NAZIA ERUM’S Mothering a Muslim is familiar and strange at the same time—familiar because of the increasing number of stories we hear now on religious discrimination, and strange because to an extent, there are also several Muslims who have been insulated from it. So far.
Mothering a Muslim opens up important questions that everyone must consider today and be encouraged to discuss. From young boys being the butt of ‘terrorist’ jokes to girls being treated disdainfully if they wear the hijab or just because of their Muslim surnames, the book looks at all aspects carefully, but always from the worried and concerned perspective of a mother. The jokes used to be about biryani earlier, but children are asked if their parents are experts at making bombs now.
Considering the political scenario in the country at the moment, this is indeed a brave book because it addresses the elephant in the room squarely. Erum establishes right at the beginning that this is a book about children and mothers who live in mixed residential settings and not Muslim- only localities. Furthermore, these are expensive and posh schools where parents irrespective of their religion or community have sent their children to get the best education available.
But no one is free of discrimination. The book lays out how it all begins in the playgrounds and reaches classrooms, where a few teachers too are guilty— either by their silence or their covert acceptance of the bullying. School after school, the story is repeated with children sometimes not bringing up the matter with their parents and deciding to sort it out on their own, leading to even more problems.
Indian Muslims, a good number of them at least, feel insulted when friends or classmates presume that they would be on Pakistan’s side during cricket matches simply because they are Muslim. That grim scenario has now morphed into something more sinister, with Muslim children being called ‘Pakistani’, having to learn from an early age that patriotism in our country is something that they must wear constantly like a badge.
To the outside world, a local Muslim community might seem homogenous, but that is not the case. Erum also lifts the curtain on ‘us’ and ‘them’ among followers of the faith, with divisions based on how Muslim one is. There are those who have their own rigid interpretations of what it means to be Muslim and anyone who doesn’t meet their criteria is looked upon with scorn. Erum puts it across thus: ‘On one side, we are increasingly being reminded of our Muslim identity. And yet, in our homes within the larger Muslim community, we are told that we are not Muslim enough. Our children too are caught in this impossible vortex.’
Navigating these tricky waters within the community and still trying to maintain good grades and fulfil their ambitions for the average Muslim child is a big ask. Having to contend with bullying and references to terrorism or Pakistan just makes it a notch more difficult. Make that several notches.

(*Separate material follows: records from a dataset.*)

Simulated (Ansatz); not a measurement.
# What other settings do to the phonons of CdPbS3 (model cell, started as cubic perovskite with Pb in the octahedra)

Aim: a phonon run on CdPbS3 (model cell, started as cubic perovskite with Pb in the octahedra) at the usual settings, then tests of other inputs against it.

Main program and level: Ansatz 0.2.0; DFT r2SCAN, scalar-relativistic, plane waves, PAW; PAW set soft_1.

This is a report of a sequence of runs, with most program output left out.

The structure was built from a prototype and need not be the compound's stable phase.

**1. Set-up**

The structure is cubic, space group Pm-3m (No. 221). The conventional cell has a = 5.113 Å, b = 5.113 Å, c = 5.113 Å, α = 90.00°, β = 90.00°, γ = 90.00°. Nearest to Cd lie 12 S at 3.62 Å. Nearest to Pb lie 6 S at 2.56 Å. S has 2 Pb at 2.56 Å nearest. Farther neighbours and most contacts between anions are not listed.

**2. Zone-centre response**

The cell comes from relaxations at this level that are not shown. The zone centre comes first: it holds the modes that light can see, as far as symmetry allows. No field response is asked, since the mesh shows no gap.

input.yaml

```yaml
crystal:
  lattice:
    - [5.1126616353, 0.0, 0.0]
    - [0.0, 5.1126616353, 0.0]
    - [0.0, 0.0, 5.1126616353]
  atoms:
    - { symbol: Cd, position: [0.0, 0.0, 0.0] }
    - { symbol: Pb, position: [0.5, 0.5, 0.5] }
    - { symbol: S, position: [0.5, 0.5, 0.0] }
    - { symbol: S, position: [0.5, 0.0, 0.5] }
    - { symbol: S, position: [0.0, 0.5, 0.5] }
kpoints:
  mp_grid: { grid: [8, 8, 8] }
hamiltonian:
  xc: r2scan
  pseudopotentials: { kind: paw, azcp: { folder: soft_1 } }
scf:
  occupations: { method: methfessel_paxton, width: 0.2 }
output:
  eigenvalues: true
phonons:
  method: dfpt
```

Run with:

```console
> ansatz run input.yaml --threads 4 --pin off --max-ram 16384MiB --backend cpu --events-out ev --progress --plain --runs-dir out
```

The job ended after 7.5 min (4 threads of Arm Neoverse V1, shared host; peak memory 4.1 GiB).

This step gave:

The book also has transcripts of some interviews along with a list of suggestions of what we can do in schools to improve the situation. Having spoken extensive with mothers and their children, Erum draws some conclusions that are hard to face and accept. Apart from being an eye-opener to the current scenario, Mothering a Muslim puts the matter of bullying in the name of religion centre-stage, drawn out from the carpets under which it has been swept so far.